We put up at the hotel of old Madame Lapierre, who is an original in her way. Some fifty years ago (I suppose) she kept a little auberge at Cauterets, when Cauterets was scarcely heard of. She has grown, into opulence as it has grown in fame and size, and now is one of the richest persons of the place. But still little Madame Lapierre retains all her old habits: six days of the week, trots about the kitchen in her original dirt, peeps into the saucepans, counts the onions, and scolds the servants, and the seventh puts on a clean muslin cap, and brings in one of the dishes herself, to show how fine she is. Withal she really is a very good old soul, civil, kind, and obliging; the only thing is, that there is no understanding a word that she says, for speaking patois sixty or seventy years has broken all the teeth out of her head, and spoilt her articulation.

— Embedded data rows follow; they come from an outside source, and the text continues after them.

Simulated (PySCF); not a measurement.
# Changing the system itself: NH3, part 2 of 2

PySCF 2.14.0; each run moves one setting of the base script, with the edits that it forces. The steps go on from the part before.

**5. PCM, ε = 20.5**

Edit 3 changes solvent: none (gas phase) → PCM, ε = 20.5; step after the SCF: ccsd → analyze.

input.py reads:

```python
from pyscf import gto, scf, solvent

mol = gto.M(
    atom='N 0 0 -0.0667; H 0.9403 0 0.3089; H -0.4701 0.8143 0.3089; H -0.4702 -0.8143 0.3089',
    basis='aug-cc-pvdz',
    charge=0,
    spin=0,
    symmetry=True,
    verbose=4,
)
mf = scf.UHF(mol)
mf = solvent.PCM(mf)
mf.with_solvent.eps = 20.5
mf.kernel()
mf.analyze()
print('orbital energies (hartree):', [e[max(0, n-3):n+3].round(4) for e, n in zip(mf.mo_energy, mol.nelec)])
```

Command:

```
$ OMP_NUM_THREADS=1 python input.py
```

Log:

Cauterets was as full as it could be. The violent hot weather had driven all the world out of large towns, and health, pleasure, curiosity, and fashion brought them all to the Pyrenees. Truly, truly, they could not have chosen a sweeter spot; grandeur and beauty become so familiar to the eye, that all the rest of the world does indeed look "stale, flat, and unprofitable." Besides, there are a thousand little lovely nooks unhackneyed by itineraries, which one is constantly finding out for one's self. I hate itineraries, they are a sort of Newgate Calendar, a record of all the common tours which have been executed for the last century. The Pyrenees have been but little tourified, or if they have I knew nothing about it, which came to the same thing.

There is a great difference between the Alps and the Pyrenees; the Alps are a country of mountains, the Pyrenees a chain. In Switzerland one is obliged to go to seek mountains: in the Pyrenees they start forward upon one; all that is beautiful and sublime is near at hand, and nature seems fond of changing from one form of grandeur to another.

Cauterets is surrounded on every side by majestic hills, and the walk to each of the sulphureous springs, of which there are several, displays new beauties at every step. That called La Raillère is the most frequented, and beyond it is a rich woody scene, dim and still, with the river divided into three or four streams, breaking over a high crag, and then foaming on under a small bridge of planks, which leads across from one rock to another. To the left lies a beautiful valley, to which we made an excursion with all the gay folks of the place. The ladies were carried in machines called chaises à porteurs, consisting simply of chairs fixed on poles and covered in with oil-cloth on all sides but one; these are carried between two men, whose dexterity is wonderful, bearing their burden up steep rocks, and over broken crags which seem quite impassable. Altogether they are not ugly in a landscape, and as we pedestrians stood upon the top of the hill and watched two-and-twenty of them following more slowly up the winding ascent, it had a very curious and pleasing effect. The pleasure of our party, however, was soon spoiled by a heavy rain, which came on and drove us back towards the town. Unfortunately, this is too frequent an occurrence in mountainous countries, and though the Pyrenees are less subject to it than many other places, they still are by no means exempt.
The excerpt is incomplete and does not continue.